Skip to content

Choosing k (Number of Clusters)

Selecting the right number of clusters is critical for balancing cluster granularity against computational cost and empty cluster waste. The scripts/select_k.py script automates this by sweeping over k values on a subsample of PQ codes.

Running the sweep

python scripts/select_k.py \
    --pq-codes data/pq_codes.npy \
    --encoder models/encoder.joblib \
    --n-subsample 10000000 \
    --k-values 10000 25000 50000 100000 200000 \
    --iterations 10 \
    --output results/k_selection.csv \
    --plot results/k_selection.png

The script supports checkpointing — results are saved to the CSV after each k value. If interrupted, rerun the same command and it resumes from where it left off.

Results on 100M Enamine REAL molecules

Benchmark configuration: AMD Ryzen 7, 64GB RAM, 10 PQk-means iterations per k.

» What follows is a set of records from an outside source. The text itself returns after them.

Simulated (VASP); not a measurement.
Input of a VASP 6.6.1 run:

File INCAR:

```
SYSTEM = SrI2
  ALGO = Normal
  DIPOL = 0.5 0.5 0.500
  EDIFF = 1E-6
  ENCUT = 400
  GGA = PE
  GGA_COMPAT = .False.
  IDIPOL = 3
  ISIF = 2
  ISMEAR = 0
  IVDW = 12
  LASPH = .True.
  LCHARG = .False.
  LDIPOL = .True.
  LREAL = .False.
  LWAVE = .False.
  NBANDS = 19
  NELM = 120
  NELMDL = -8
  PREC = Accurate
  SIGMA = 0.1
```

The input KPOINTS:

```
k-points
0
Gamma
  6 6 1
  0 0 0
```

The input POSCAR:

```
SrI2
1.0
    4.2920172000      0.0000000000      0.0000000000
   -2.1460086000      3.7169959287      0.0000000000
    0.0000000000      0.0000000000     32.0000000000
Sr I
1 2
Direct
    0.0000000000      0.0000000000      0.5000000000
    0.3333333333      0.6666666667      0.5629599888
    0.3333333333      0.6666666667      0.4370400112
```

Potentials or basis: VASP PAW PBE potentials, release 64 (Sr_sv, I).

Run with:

k Avg Distance Empty Clusters Median Cluster Size Fit Time
10,000 3.65 6.8% 8,945 1.3 h
25,000 2.74 13.3% 3,673 3.1 h
50,000 2.17 19.6% 1,876 6.2 h
100,000 1.69 26.6% 956 12.6 h
200,000 1.30 34.7% 492 26.4 h

How to interpret these metrics

  • Avg Distance: Mean PQ-space distance from each point to its assigned centroid. Lower is better, but diminishing returns set in quickly.
  • Empty Clusters: Fraction of clusters with zero members. High values mean you're over-partitioning — the data doesn't have that many natural groupings.
  • Median Cluster Size: Typical number of molecules per cluster. Determines how many molecules you see in each leaf TMAP.

Guidelines

  • k = 50,000 is a good default — under 20% empty clusters, median size ~1,900, and the avg distance improvement starts plateauing beyond this point.
  • k = 100,000 if you need tighter clusters and can tolerate ~27% empty clusters.
  • Beyond 200K, over a third of clusters are empty — diminishing returns.

Scaling estimates

Fit time scales linearly with both n (number of molecules) and k:

Scenario Estimated Fit Time
1B molecules, k=50K ~2.6 days
1B molecules, k=100K ~5.2 days
2B molecules, k=100K ~10.5 days

Memory requirements

PQ codes are (n, 42) uint8 arrays. At 1B molecules this is ~42 GB. Ensure your system has sufficient RAM, or use the --n-subsample flag to fit on a representative subset and then assign in chunks.